I think it was the sleek plastic stocks along with the effortless adjustments of the micro click peep sights and variety of inserts to choose from, and the devastating mass of the wide array of connical bullets that are now available and who can resist those powder pellets? :)
 
In the early 1960's I shot dove and quail with an old friend of the family who, often as not, did his shooting with an original English ML 14 gauge. Even when he used cartridge guns, they were all loaded with black powder. Ithica, LC Smith, Parker, Purdey, H&H. He shot like no one I've seen before or since, and I was more than convinced it was the black powder. Not surprisingly, my first ML was a double 12 gauge and I did a whole lot of bird hunting with it including waterfowl.

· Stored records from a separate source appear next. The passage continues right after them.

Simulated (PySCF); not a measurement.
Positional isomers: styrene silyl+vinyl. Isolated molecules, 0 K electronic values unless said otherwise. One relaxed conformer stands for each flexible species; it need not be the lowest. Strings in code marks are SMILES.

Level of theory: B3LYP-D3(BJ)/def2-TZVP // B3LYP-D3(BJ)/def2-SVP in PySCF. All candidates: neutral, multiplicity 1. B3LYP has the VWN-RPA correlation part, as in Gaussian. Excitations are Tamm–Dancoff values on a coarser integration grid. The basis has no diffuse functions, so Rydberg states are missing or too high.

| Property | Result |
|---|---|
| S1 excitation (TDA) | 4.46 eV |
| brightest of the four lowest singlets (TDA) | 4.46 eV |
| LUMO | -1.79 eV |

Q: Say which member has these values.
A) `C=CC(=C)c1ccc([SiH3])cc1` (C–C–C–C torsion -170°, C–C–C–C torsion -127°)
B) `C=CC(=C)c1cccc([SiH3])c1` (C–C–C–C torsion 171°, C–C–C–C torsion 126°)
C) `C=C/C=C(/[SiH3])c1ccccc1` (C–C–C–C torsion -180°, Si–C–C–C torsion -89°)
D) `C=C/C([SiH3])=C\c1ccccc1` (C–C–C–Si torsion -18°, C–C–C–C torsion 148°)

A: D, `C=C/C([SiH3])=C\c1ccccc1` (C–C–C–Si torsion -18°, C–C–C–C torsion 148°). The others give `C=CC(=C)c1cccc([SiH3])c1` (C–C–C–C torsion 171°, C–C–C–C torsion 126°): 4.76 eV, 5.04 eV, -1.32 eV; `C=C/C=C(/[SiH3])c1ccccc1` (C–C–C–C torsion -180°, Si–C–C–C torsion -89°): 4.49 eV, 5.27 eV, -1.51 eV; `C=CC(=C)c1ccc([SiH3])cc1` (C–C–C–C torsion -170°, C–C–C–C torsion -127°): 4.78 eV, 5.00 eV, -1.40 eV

Got a little more meat on my bones and he got me into shooting his collection of fine old English and assorted European double rifles. Most were cartridge, but some were ML. He died while I was in high school and I got distracted by girls, college, wife, family and job, so it took quite a while to get around to the rifle side of things. Like about 40 years. Can't imagine why it took so long, but there you have it.

Never learned what became of all his guns, but I clearly remember a whole bunch of his "Kentucks" standing muzzle down in a wooden barrel like umbrellas in one corner of his living room. Those were every day guns, and the good ones were squirreled away with his other rifles and shotgun in his "gun room." No doubt he had several hundred guns, and the newest probably predated WWI. I'm betting the stuff is scattered through collections all over the country now.

Can you guess what pops up in my dreams sometimes?